For me, it was an immediate immersion into filming. While I logged a lot of hours shooting with a digital video camera back in high school, I had only shot one test roll of actual 16mm film on the Bolex before we left for Mt. Hood-and we left before I even got the chance to review it.

The floating 360’s, backflips, rail slides, box grinds, and Max’s switch rodeo 540’s punctuated the first day’s action, but Bones was looking for something else. While productive and easy, filming in a public terrain park means having other skiers, snowboarders, chairlifts, and resort buildings occasionally appearing in otherwise beautiful shots. Bones was after something more unique and impressive than the terrain park tables, and there was no place better than the gullies and ravines outside Timberline Ski Area. Our second day on snow found us hiking and skinning up from the parking lot early in the morning to scout out possible locations. After climbing for a little while and ruling out a few options, we found a feature that had some promise. One gully had a small, secondary ridgeline that dropped to the floor, creating a gap between that ridge and the main wind-lip over the gully. After a test of the in-run, it looked we could build a step-up gap jump where the skiers would drop into the gully, speed up a jump carved from the smaller ridge, jump over the gap between the ridges, and “step-up” onto the main ridge. With the slow snow, it was a gamble, and it would require a lot of work to build it.

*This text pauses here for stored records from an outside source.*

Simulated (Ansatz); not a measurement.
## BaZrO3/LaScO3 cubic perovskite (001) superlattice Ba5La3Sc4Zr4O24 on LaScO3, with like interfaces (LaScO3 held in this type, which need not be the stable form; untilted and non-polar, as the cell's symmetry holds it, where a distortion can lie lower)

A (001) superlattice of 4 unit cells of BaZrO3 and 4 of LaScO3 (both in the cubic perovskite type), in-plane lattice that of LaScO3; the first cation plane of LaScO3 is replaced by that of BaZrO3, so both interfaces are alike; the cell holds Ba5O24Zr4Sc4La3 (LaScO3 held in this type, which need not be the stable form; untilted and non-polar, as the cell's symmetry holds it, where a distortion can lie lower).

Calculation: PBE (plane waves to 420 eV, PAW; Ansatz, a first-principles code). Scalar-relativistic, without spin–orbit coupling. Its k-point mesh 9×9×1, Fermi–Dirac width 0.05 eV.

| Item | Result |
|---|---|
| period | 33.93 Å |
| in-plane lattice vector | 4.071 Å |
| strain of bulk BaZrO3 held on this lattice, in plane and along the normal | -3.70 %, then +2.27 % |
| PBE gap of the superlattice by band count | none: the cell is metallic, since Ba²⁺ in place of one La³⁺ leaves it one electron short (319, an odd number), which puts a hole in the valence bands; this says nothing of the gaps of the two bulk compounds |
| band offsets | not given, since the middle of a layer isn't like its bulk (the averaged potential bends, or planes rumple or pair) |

The area of the step-up jump, where the wall of the gully has slid off (almost dead center). Looking closely just below that, you can see the shape of the big kicker between the two islands of dirt.

Unlike little backyard kickers and jumps that I’ve built in the meadows and hills back east, this was a full production. I didn’t realize how much work a jump like this required. Without the benefit of large snow shovels, plywood forms, or even a level working area, we set to work carving the jump into the wall of the gully and building it out, using our skis as forms and our avalanche shovels to move snow. The project required more than just carving out a lip to jump off of; we had to build a level platform for nearly half of the in-run. As the afternoon grew later, we decided to try it out. I started rolling the camera as the first skier dropped in, sped along the in-run, hit the lip, and-SPLAT-failed to clear the gap. We had a few problems… having to edge hard around a corner on the in-run cost precious speed; similarly, a big dip before the jump meant losing a lot of speed climbing the lip.

 

Ben Dolenc (top) and Scott Murray (left) with the super-kicker (this was taken before it melted and we rebuilt it even bigger the next day.

The whole crew set to work, raising the level of the transition by over two feet, and building a banked berm on the corner. After nearly eight hours of work, the skiers tried again, with disappointing results. It was faster, but not fast enough. Ready to get off the hill, we decided to return the next morning, on firmer snow to attempt it one last time before moving on to other things. Early the next morning, we headed up again, and after several attempts it became final. The first few skiers cleared the gap, but it wasn’t the shot Bones wanted. Without enough speed, the jump lacked the height and the distance to make it look truly impressive. This time, the gamble did not pay off for us, and we desperately needed a productive spot to make up for lost time.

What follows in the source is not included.